The private placement closed in February 1993 with gross proceeds of $873,531.10
resulting from the offering.

HOLDERS
- -------

     At December 31, 1995, there were approximately 292 holders of record of the
Company's Common Stock, 176 holders of record of the Company's Preferred Stock
and 84 holders of the Company's Series A Preferred Stock.  No trading market
currently exists for the Series A Preferred Stock but the Company intends to
register the Series A Preferred Stock under the Securities Exchange Act of 1934,
as amended (the "1934 Act") and to develop a market therefor.  The Company does
not anticipate paying dividends on any of its securities for the foreseeable
future, and intends to utilize any operating revenues in the operation of its
business.

DIVIDENDS
- ---------

     The Company has made one dividend payment aggregating $37,503 on July 12,
1988, on outstanding shares of Preferred Stock, or $0.0625 per share for 600,046
shares of Preferred Stock.  The Company intends to pay dividends on its
securities as soon as practicable after cash flow covers operating expenses.

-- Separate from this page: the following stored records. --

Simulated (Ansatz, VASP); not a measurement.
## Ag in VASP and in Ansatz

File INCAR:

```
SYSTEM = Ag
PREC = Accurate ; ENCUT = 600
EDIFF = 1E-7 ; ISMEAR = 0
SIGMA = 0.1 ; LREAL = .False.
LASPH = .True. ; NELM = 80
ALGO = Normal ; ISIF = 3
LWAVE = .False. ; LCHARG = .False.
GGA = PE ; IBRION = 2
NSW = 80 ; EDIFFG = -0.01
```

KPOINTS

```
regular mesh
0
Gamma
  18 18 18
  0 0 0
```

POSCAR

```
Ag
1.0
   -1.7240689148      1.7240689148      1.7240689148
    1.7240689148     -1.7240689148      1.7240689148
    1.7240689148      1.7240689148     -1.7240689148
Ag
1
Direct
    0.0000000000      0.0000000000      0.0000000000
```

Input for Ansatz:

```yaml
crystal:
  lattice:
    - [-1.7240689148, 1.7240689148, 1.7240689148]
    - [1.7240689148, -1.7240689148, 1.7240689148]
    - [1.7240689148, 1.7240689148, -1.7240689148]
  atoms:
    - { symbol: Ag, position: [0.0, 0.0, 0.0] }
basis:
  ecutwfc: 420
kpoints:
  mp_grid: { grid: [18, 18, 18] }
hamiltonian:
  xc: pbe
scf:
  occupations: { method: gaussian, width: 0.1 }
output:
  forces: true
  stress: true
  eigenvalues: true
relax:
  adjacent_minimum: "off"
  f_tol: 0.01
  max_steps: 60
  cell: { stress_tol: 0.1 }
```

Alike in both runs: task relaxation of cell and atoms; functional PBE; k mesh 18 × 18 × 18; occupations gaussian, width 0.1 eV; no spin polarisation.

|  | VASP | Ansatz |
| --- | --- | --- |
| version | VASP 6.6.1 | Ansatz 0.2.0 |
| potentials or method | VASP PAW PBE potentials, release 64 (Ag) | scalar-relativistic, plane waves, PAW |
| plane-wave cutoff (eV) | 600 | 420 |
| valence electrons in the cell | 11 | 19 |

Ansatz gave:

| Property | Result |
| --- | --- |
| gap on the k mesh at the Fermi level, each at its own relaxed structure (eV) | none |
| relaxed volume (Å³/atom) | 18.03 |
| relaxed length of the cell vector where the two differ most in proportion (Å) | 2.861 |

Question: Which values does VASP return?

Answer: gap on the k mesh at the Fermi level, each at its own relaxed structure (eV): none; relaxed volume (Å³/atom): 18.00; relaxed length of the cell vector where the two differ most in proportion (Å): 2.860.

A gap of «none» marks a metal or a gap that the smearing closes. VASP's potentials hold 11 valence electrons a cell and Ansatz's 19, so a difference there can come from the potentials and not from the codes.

      ITEM 6.  MANAGEMENT'S DISCUSSION AND ANALYSIS ON PLAN OF OPERATION
               ---------------------------------------------------------

     The discussion below should be read in conjunction with the financial
statements of the Company included in this Annual Report on Form 10-KSB for the
fiscal year ended December 31, 1995.

LIQUIDITY AND CAPITAL RESOURCES:  Material Changes in Financial Condition
- -------------------------------

     The Company is registered under the Investment Advisers Act of 1940, as
amended, and serves as investment advisor to one mutual fund, Monitrend Mutual
Fund (symbol: "MONITR"), pursuant to an Investment Advisory Agreement.  At
present, the Company receives revenues only by rendering advisory services to
MONITR for advisory fees.  The Company's ability to generate cash sufficient to
meet its future operating needs depends upon its earning advisory fees.  The
amount of advisory fees received by the Company is determined by the amount of
funds under management.  Such fees are an important factor in determining the
future liquidity of the Company as such fees are the Company's only present
internal source of liquidity and, at present, the Company has no external source
of liquidity.  The Company has no material unused source of liquid assets.  To
augment its present operations, the Company may form or acquire management
rights to additional series or mutual funds to which the Company would serve as
investment advisor.

     The Company has agreed that it will furnish to MONITR, at the Company's
expense, all office space and facilities, and equipment and clerical personnel
necessary for carrying out the Company's duties under the Investment Advisory
Agreement.  The Company will also pay all compensation of all trustees, officers
and employees of MONITR who are affiliated persons of the Company.  All costs
and expenses not expressly assumed by the Company under the Investment Advisory
Agreement shall be paid by MONITR, including, but not limited to, (i) interest
and taxes; (ii) brokerage commissions; (iii) insurance premiums; (iv)
compensation and expenses of its trustees other than those affiliated with the
Company; (v) legal and audit expenses; (vi) fees and expenses of MONITR's
administrator, custodian, shareholder servicing or transfer agent, and
accounting services agent; (vii) expenses incident to the issuance of its
shares, including issuance on the payment of, or reinvestment of, dividends;
(viii) fees and expenses incident to the registration under Federal or state
securities laws of MONITR or its shares; (ix) expenses of preparing, printing
and mailing reports and notices and proxy material to shareholders of MONITR;
(x) all other expenses incidental to holding meetings of MONITR's shareholders;
(xi) dues or assessments of or contributions to the Investment Company Institute
or any successor; (xii) such non-recurring expenses as may arise, including
litigation affecting MONITR and the legal obligations which MONITR may have to
indemnify its officers and trustees with respect thereto; and (xiii) all
expenses which MONITR agrees to bear in any distribution agreement or in any
plan adopted by MONITR promulgated under the 1934 Act.  The Company has agreed
to reimburse MONITR for certain expenses above 1.45% of average net assets for
four of the Funds.  On two of the Funds, the Company is not required by contract
to reimburse the Funds for expenses but may do so based upon management's
discretion or varying state regulations.  The Company is not required to
reimburse the Fund for expenses related to the Adjustable Rate Fund.  The
reimbursement was $255,204 for 1995, $154,101 for 1994,  $90,126 for 1993,
$67,881 for 1992, $128,173 for 1991, $103,428 for 1990, and $100,891 for 1989.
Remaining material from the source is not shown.